Current issue

Vol.26 No.4

Vol.26 No.4

Volumes

© 1984-2017
British APL Association
All rights reserved.

Archive articles posted online on request: ask the archivist.

archive/10/3

Volume 10, No.3

At Play with J: Tacit Definition

by Eugene McDonnell

You may be among the readers of Vector whose stomachs start churning or whose eyes glaze over when they read the words “tacit definition” in articles about J. This column is meant for you. It is going to take the approach that you know how to write an APL function, and might not be averse to learning how to write a J function in a similar fashion.

The example I shall use is fairly short – just ten lines – and may possibly even be of use to some of you. It was shown to me by Joey Tuttle many years ago. It’s called “factors” and it factors a positive integer n. The result of factors n is an ordered list of primes such that n is the product over the list, that is, n = */ factors n. It was able to find the factors of the 18-digit number (2^59)- 1 (576460752303423487), which are 179951 and 3203431780337, in 3 minutes and 37.1 seconds on a Macintosh Quadra 700.

Various methods of finding the prime factors of a number are given in Knuth, Seminumerical Algorithms, Section 4.5.4 “Factoring into primes”, pp. 338-360. The method used here is the simplest one, Algorithm A, which divides the number by increasingly larger primes until all factors have been found, but the method has been vectorized so that more than one factor may be found at once.

The argument must be a positive integer not greater than max, where max is a number derived from the floating-point characteristics of your computer. This discussion assumes that your computer uses IEEE floating point arithmetic, which is the case for PCs, Macintoshes, and most Unix machines. On PCs and Unix machines the maximum is the 16-digit (2^53)-1 (9007199254740991). For Macintoshes it is the 19-digit (2^63)-1 (9223372036854775807), or 1024 times as large. These are the largest integers which can be represented to full accuracy on those machines without special programming.

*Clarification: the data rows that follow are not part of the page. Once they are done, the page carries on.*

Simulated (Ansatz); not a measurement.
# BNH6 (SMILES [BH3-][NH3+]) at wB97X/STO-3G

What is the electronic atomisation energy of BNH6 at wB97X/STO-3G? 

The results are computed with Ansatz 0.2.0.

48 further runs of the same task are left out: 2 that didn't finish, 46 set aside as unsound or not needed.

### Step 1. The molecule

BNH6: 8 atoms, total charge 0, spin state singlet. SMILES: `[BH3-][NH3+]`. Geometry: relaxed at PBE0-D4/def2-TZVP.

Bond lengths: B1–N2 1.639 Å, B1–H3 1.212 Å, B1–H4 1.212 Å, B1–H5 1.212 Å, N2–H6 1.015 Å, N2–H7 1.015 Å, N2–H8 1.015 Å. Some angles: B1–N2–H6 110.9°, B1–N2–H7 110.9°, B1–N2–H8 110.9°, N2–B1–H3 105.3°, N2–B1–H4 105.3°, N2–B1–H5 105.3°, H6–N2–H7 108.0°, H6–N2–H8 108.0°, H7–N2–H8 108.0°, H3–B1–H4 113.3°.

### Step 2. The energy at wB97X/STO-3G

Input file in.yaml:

First I’ll show the function definition, then give explanations of its lines, paying special attention to those things that differ from APL.

Function Definition

Let’s assume for the moment that you created the function text, called “text”, below. It could be in the form of a character matrix, a character string delimited by carriage returns, or a vector of boxed character vectors.

0.    f =. i. 0 
1.    t =. 2 3 5 7 11 13 17 19 23 29 31 37 
2.    o =. +/\ 432 $ 4 2 4 2 4 6 2 6 
3. L) m =. (-. * t |!.0 y.) # t 
4.    f =. f , m 
5.    y. =. y. % */ m 
6.    $. =. > (* # m) { $. ; L 
7.    t =. o + {: t 
8.    $. =. > (y. >: *: {. t) { $. ; L 
9.    f =. /:~ f , y. -. 1 

The line numbers are merely for reference. They are not part of the function.

The first thing to notice is that there is no header line, so it would seem that we can’t tell whether there is an explicit result or not, nor what its name is if there is one, nor what the function name is, nor what its valence is, nor what the argument is named, nor which variables are local.

Here is how each of these questions is resolved:

Explicit result. Every J function has an explicit result, and it is the value of the last expression executed.

Function name. In J a function is named the same way that a variable is named, by assignment, denoted by (=.). However, we can’t just write factors =. text because all that this would do would be to create another variable named “factors” with the same value as “text”. We have to use the “definition” operator, symbolized by the colon (:), whose result is a function, not a variable. Our function is monadic, so to give it a name we write factors =. text : '' and this creates the function named “factors”.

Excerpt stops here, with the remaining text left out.